One of the more powerful features of IBM’s PowerVM product suite is the ability to share I/O resources via the Virtual I/O Server (VIOS). VIOS is a virtual appliance running in its own partition(s) and is responsible managing shared access to network and storage devices. For the purposes of this post, I am going to focus on storage virtualization and the coming changes in VIOS 2.2 SP01 due out later this month.
At present there are two methods for virtualizing disk storage via the Virtual I/O Server. VIOS can either act as a storage virtualizer (vSCSI), or as a storage pass-through by sharing access to fiber channel adapters via N-port ID Virtualization (NPIV). Both methods have their pros and cons, and a single environment may simultaneously use both vSCSI and NPIV to accomplish a given design goal.
The vSCSI storage virtualization method was introduced with VIOS in 2004. With vSCSI virtualization, LUNs are assigned to the VIO server(s) and are re-presented to the client LPARs as generic SCSI disks attached to a vSCSI client adapter. Any specialized storage device drivers or multipath I/O code runs within the VIO server.

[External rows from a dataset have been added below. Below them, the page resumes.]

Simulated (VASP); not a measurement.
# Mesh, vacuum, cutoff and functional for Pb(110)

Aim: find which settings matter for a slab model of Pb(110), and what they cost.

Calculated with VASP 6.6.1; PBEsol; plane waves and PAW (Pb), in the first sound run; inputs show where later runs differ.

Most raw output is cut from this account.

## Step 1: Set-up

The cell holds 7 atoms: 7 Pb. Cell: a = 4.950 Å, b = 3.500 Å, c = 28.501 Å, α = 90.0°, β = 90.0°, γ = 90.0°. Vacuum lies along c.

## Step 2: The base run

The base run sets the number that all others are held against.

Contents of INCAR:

When a VIO client accesses a vSCSI disk, the vSCSI initiator makes a hypercall to the PowerVM hypervisor, which in turns notifies the VIO server of the request. The VIO server determines which physical adapter(s) are required to serve the request and sends their hardware addresses to the hypervisor. Finally the hypervisor maps the adapter physical address to the VIO client’s data buffer address to set up the data transfer directly from the physical adapter to the client. This transfer is done via the Logical Remote DMA protocol and does not require the VIO server to buffer the data transfer. This makes vSCSI data access extremely efficient as the only virtualization overhead is in the address resolution stage of the data transfer.
The primary benefit of vSCSI is that it consolidates the device driver setup and configuration into a relatively small number of logical partitions. Instead of having to maintain SDD, PowerPath, or another driver in each of the client partitions, this work is consolidated into the VIO servers. Additionally, if redundant VIO servers are deployed (which is highly recommended), storage device driver code can be updated in the VIO server without affecting the client LPARs. Having a relatively generic storage configuration in the client LPARs reduces the workload on the systems administrators and improves availability.
The most common criticism of the vSCSI approach is that it can become unwieldy to manage in a large environment. Each VIO server that can serve a given client LPAR must have all of the storage that the client LPAR requires mapped to it. In a Live Partition Mobility environment, the VIO servers on each of the physical Power Systems servers that can potentially host the client LPAR must also have the client’s storage mapped. Unless careful documentation is maintained, it is possible to accidentally reassign storage that is in use on one client to another. If this happens, data corruption is the result.
NPIV, on the other hand, uses the VIO server to create a synthetic fiber channel adapter in the client LPAR. This synthetic adapter has its own WWNN which appears to exist independently of the physical fiber channel HBA in the VIO server. When storage is provisioned to the client LPAR, it is mapped directly to the virtual adapter WWNN. The VIO server does not see the client storage and is not involved in data transfers. Provisioning storage, in effect, looks exactly like provisioning storage to a non-virtual environment.
Since LUNs are provisioned directly from the storage device to the client LPAR, any specialized device drivers and multipath I/O code must be installed in the client LPAR. This makes the managing the client LPAR a bit more complicated and can affect availability if updating the driver(s) requires a reboot.
To summarize, vSCSI places all of the intelligence in the VIO server at the expense of increasing complexity in VIO server management. NPIV places all of the intelligence in the VIO client at the expense of complexity in VIO client management. Since, in most environments, the number of VIO clients is an order of magnitude greater than the number of VIO servers, I tend to make use of vSCSI over NPIV. Both methods, however, are equally valid and the choice of which to use should be a pragmatic decision.
On October 7, 2010, IBM announced a new set of VIO server based storage management features that look to provide a third way to manage storage in a large virtual I/O environment. VIO server enhancements include thin provisioning of VIOS based storage, shared storage pools, and improved virtual storage management. These enhancements are scheduled to be included in VIOS 2.2 SP01 which is scheduled to become Generally Available in December 2010.
While I have not yet had the opportunity to test VIOS 2.2 SP01 in my lab, I am told that it provides the ability to explicitly create clusters of VIO servers that are aware of how storage is being used across the cluster. Each VIO server in the cluster will use common device names and metadata. This will allow the creation of a single storage pool that spans all VIO servers that serve a given client population instead of the current process of manually tracking vSCSI assignments. This alone addresses the majority of the problems in large vSCSI environments.
Incorporating thin provisioning and other advanced storage management techniques into the VIO server itself also has great potential. I’m looking forward to seeing how these are implemented and how they can be used to more efficiently manage storage in my virtual environments. There are interesting times coming in the VIO server world.